New Year Message

Andrew Lownie reflects over the past year and the changing times in the literary business.

There is no denying that it is becoming harder to be published by a mainstream publisher. First-time authors can find it difficult to secure a agent and a publishing deal whilst many publishers are not re-commissioning authors whose previous books have not met expectations. There is some ageism and a preference for authors who are promotable - young, famous, attractive or preferably all three. It is also increasingly difficult in non-fiction to find commercial subjects which have not already been recently covered and editors and booksellers seem prone to trends. "History is out and politics is in," claimed one of my literary agent colleagues last week.

If it is any consolation, I cannot detect such a trend. This year I have sold more books than ever before - seventeen of them history books - but what is certainly happening is that advances are coming down to more accurately reflect the much lower royalties which are being paid on heavily discounted books. In 2003 I sold twenty seven books in the UK with an average advance of £52,592. Last year the total was twenty seven titles again but the average advance had dropped to £31,070. This year I have sold thirty eight books but with an average of £23,914. The American market is also tougher. Last year ten titles were sold to the US with an average advance of just under $40,000. This year there have been four sales averaging $27,500. Total sales in translations were twenty eight in 2003, eighteen in 2004 and fifteen in 2005.

Eleven books this year were first books, a further sixteen sales were to authors who had just joined the agency and only eleven new contracts were for existing authors. This compares to six first books, five books by new authors and sixteen new contracts for existing authors in 2003 and four first books, ten books by authors new to the agency and thirteen contracts for current authors in 2004. I leave you to deduce what trends you can from these figures!

Visitors to the website have dropped slightly during the last few months, possibly because the monthly article did not run, but it remains in the top three UK literary agencies in terms of visitors. If you type 'UK literary agent' or 'UK literary agency' into Google, the site comes up fifth and third . As the sites above are directory rather than agency websites it actually means the website comes out ahead of any other specific UK literary agency. The credit for that goes to Mike Pead and his team who have been incredibly efficient in dealing with updates and my thanks go to them for all their hard work. We will be doing a further revamp of the website over the Christmas holidays to make it more user friendly to both authors and publishers. There will be a separate section for forthcoming titles, an expansion of the section on film options and I will be providing a blog on the daily work of the agency. We would welcome any further suggestions.

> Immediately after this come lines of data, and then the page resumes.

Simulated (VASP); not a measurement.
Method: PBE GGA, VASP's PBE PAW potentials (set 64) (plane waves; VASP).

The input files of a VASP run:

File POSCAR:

The agency receives some five hundred submissions a week, all of which I initially assess , with some dozen passed out each week for further detailed reports of several pages from the agency readers. My thanks go to John Jarrold, Michelle Looknanan, Genna Gifford, David Haviland and David Smith for their excellent and speedy work without which the agency could not operate. My thanks, too, to my foreign sub-agents and, in particular, Camilla Ferrier at the Marsh Agency who has been responsible for most of the translation sales.

Last, but not least, my thanks to all the editors with whom I have dealt this year and to all my authors, all of whom have contributed to the success of the agency and make my job so interesting and fullfilling. Happy Christmas and best wishes for 2006. Andrew Lownie.